1. How to calculate voltage drop for 300feet long 2 parallel cable of 24VDC ?
2. What is best cable size I can use for less voltage drop ?

What metric is being used to determine "best" cable size? Whatever cable size you consider, a "better" cable size can be had, "for less voltage drop", by just going to a bigger cable. So you need a more useful way to define the criteria by which to determine not when a cable size is "best", but rather when it is "good enough".

Do you know how to calculate the voltage drop across a resistance that is carrying a particular current via Ohm's Law? If not, that is where we need to start the discussion.

Be aware that just knowing the voltage drop across the cable may or may not be sufficient to determine in the cable is good enough. What kind of load are you dealing with? Are there significant start-up currents? Does the load have sharp transients which result in high currents for short amounts of time each cycle?

 

The figure to remember is that 1mm^2 cable has a resistance of 17mΩ/m.
For 2.5mm^2 cable simply divide that figure by 2.5 etc.
If you live in a country that uses a weird way of defining cable sizes then the job is so much harder.
Determine the percentage loss that is acceptable at full power.
Then calculate the cable resistance that gives that loss.
Divide by the length x2 (because it goes there and back) to give the resistance per unit length.
Divide 17mΩ by the resistance per unit length and that is the cable size required.

Remember that the percentage loss reduces at part load, loss is proportional to the square of current.

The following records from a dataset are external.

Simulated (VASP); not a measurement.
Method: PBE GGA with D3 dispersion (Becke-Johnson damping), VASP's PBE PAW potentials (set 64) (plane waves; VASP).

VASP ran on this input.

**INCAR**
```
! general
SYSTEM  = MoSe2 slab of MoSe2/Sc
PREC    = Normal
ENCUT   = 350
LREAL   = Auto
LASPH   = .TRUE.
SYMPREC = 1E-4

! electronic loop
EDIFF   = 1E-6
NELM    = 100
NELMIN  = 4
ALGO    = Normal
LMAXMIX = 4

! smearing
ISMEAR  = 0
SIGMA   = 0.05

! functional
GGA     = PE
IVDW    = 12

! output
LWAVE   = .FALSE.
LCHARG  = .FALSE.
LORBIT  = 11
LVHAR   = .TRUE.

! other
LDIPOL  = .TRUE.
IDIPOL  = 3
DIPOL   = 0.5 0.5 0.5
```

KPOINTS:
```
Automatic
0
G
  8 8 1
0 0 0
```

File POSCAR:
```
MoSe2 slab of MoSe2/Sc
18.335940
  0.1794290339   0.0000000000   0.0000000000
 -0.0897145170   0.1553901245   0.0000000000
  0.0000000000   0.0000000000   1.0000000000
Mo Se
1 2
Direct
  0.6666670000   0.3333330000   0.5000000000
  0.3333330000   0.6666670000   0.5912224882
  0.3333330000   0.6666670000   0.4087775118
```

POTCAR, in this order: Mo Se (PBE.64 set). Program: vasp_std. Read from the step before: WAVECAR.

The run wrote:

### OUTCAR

Your country's electrical regulations will give minimum cable sizes for various currents which are determined by heating.
These will generally be too small to give an acceptable loss at low voltages.

 

just put 24VDC PSU at that panel... that way voltage drop is in the AC line.
since the long wires are part of 4x higher voltage, current (and voltage drop) will be small.
also output of regulated PSU will not be affected.

 

1. How to calculate voltage drop for 300feet long 2 parallel cable of 24VDC ?
2. What is best cable size I can use for less voltage drop ?

lets see... first you need same units...

300ft distance means that total conductor length is 600ft or 600ft*0.3048ft/m = 182.88m

from post #5 we get resistance of 0.0068 Ohm/m for 2.5mm^2 conductors.

you multiply the two and get 1.2436 Ohm
if the current is 6A, that means voltage drop is

V=I*R = 7.46Volt
so if you are transferring 24VDC from a 24VDC supply, you will get 16.54V at the remote panel... Not good.
you can increase wire size from 2.5mm^2 to 16mm^2 to get the voltage drop reduced to 1.17V so you get 22.83V at the remote panel. better but look at the wire size and the cost...

you could save money by choosing different PSU such as 32VDC to get 23.54VDC at the remote end. cheaper and still better result.

you could also use PSU with sense input. then you need to run 4 wires (two of them can be smaller since only used for sensing voltage at remote location). Then PSU will measure voltage at the remote side and boost own output as needed to correct for voltage drop. this way you get actual 24VDC at the output as long as encountered voltage drop is within regulation limit of the PSU.

and as suggested, you could also use the AC to transmit power... since 120VAC is about 4-5 times higher voltage, current will be accordingly smaller, and so is the voltage drop. In other words instead of 7.5VDC drop, you would only get some 1.5-2VAC drop.
and the PSU would produce 24VDC which is regulated locally therefore you do get 24VDC.

this is exactly the same principle that decided the war of currents more than a century ago - use higher voltage for transmission to minimize losses and allow smaller conductor size (more economical solution).